On the Media-Archaeology of Noise in Recorded Music
In the introduction to his article “Mapping Noise. Techniques and Tactics of Irregularities, Interception, and Disturbance” (chapter 12 of Media Archaeology. Approaches, Applications and Implications, the book he co-edited with Erkki Huhtamo in 2011), Jussi Parikka writes:
“this chapter does not address the important notions of noise in acoustics, sonic art, and soundscape studies, in which works by Douglas Kahn, Jacques Attali, Paul Hegarty, Emily Thompson, and Jonathan Sterne are exemplary […] it primarily addresses noise in the context of telecommunications, networks, and digital culture.” [258].
To me, such a separation of acoustic noise and noise in telecommunication seems increasingly problematic and highly artificial.
Influential, insightful and thought-provoking as they undoubtedly are, the noise analyses of the likes of Kahn, Attali and Hegarty always leave me with the uneasy feeling that the actual phenomenon of noise in recorded music, to quote Greg Hainge’s recent Noise Matters, “remains[s] out of reach in some way.” As with so many writings on music – either within or outside musicology – readings of noise often touch upon many relevant issues, but keep losing track of the actual, sounding specificity of their subject. They are often either too general or too specific, in both cases trading a plurality of noises for one singular Noise. Consequently, they tend to smother the specificity of different noises under the weight of a very broad or very narrow analysis.
Of the authors mentioned by Parikka, both Sterne and Thompson can be credited for breaking this trend by shifting the focus to historiographical accounts of recorded sound and music. By doing so, their works did shed a valuable and much needed new light on the changing position of noise under the influence of sound recording. However, for both Sterne and Thompson, assessing the scientific and technological history and historiography of sound recording is more important than its consequences in the domain of music. And whilst authors such as Paul Thebergè, Mark Katz, Aden Evens, Evan Eisenberg and Albin Zak III have written about the many consequences of recording technology on musical productions and reception, as well as on what Simon Zagorski-Thomas dubbed the ‘musicology of record production,’ their work often lacks the conceptual depth of media-archaeological approaches, limiting its usefulness for a more thorough revaluation of the position and importance of noise in recorded music.

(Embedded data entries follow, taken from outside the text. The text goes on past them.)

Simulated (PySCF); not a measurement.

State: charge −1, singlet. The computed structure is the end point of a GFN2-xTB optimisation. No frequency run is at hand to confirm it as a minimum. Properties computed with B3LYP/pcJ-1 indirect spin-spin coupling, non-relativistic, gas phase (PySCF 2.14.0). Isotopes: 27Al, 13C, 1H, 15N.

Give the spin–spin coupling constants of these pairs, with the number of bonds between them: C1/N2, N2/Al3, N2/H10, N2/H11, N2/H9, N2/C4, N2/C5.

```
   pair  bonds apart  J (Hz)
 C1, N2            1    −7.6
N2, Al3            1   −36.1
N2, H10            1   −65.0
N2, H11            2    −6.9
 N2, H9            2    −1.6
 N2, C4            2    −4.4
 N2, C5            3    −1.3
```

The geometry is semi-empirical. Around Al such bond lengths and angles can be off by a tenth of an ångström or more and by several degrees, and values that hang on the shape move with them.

Taking all this into consideration, I would argue that, given their strong scientific, technological and conceptual interconnection with – both analogue and digital – communication media, sound recording technologies are the ideal vehicle to assess the continuum, instead of the discrepancies, between what Parikka calls the “important notions of noise in acoustics, sonic art, and soundscape studies” and “noise in the context of telecommunications.” As sound recording has dealt with the unavoidability of noise and the necessity of noise reduction from its very conception onward, especially in the context of recorded music it has developed a refined sense for the many ways in which noise can be both highly desirable and very disturbing. Taking the continuum between acoustic noise, communicational noise and informational noise as the focal point of analysis provides, I suggest, the starting point for developing what might be called a media-archaeological account of noise in recorded music.